I've saved a few searches for unchecked todo lists occuring in notes under various tags (e.g. todo:false tag:rubydsl) and that gives me a lightweight way to track the stuff I need to deal with that's organic to my notes instead of living off in an external, dedicated todo app.

Evernote's good for reusable checklists, too: I use a checkbox list and save it in a "templates" folder. When I want to run through a new instance of the checklist, I can right-click -> copy to notebook -> inbox.
posted by mph at 11:40 AM on December 20, 2012 [3 favorites]


Truth be told, all I really need is a program that does two things:

1. Support hierarchical entries to allow for sub-tasks in larger projects.

2. Support a sort-by-due-date view that flattens all entries down to a timeline, so I know what then hell I should be worried about right now.

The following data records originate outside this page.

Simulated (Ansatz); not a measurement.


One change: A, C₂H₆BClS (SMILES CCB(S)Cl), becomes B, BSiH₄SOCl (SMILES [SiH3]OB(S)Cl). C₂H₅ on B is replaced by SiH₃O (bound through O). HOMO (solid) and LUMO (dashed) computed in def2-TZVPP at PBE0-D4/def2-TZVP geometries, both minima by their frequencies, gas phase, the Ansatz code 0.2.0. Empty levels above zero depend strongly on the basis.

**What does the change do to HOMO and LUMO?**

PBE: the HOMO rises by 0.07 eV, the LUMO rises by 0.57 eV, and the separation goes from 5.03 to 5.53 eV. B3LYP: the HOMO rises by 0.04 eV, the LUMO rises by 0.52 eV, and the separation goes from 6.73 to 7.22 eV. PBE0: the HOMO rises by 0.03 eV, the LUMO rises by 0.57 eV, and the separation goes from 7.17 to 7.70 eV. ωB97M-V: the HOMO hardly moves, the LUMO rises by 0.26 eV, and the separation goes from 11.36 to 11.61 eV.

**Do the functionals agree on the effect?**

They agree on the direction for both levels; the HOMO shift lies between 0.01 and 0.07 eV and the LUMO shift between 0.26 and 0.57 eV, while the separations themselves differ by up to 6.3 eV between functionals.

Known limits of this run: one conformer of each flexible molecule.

If there were some way to cross-link between asks and to create e-mail reminders, that would also be swell.

So…any recommendations? I'm sort of done with Wunderlist for exactly the above reasons…
posted by LMGM at 11:48 AM on December 20, 2012 [2 favorites]


I used keynote for years and years. It is freeware, but abandoned. I moved from Windows to Linux at work and have desperately searched for a replacement. I am currently stuck on Keepnote, but fear I may be pushing it's boundaries.

I miss the tree view on the left and tab view and the way I could organize under keynote. I've tried all the others recommended from endless google searches.

My needs are simple: take notes, keep simple records (all text based) in a tree structured order, but with tabs to break them out into to dos, personal records, notes on systems I support and on and on. I do not need any web interface or phone app or anything. This workflowy wouldn't work for me.

This is too bad. But I am glad to see metafilter kicking ideas on this around. Maybe I can find one from someone, here.
posted by Nadie_AZ at 12:04 PM on December 20, 2012 [1 favorite]


I'm joining so I can win the lottery.
posted by yoga at 1:02 PM on December 20, 2012 [1 favorite]


LOL, I didn't realize todo.txt was an actual product. I meant that I use a text file called todo.txt which I edit with Notepad or Vim.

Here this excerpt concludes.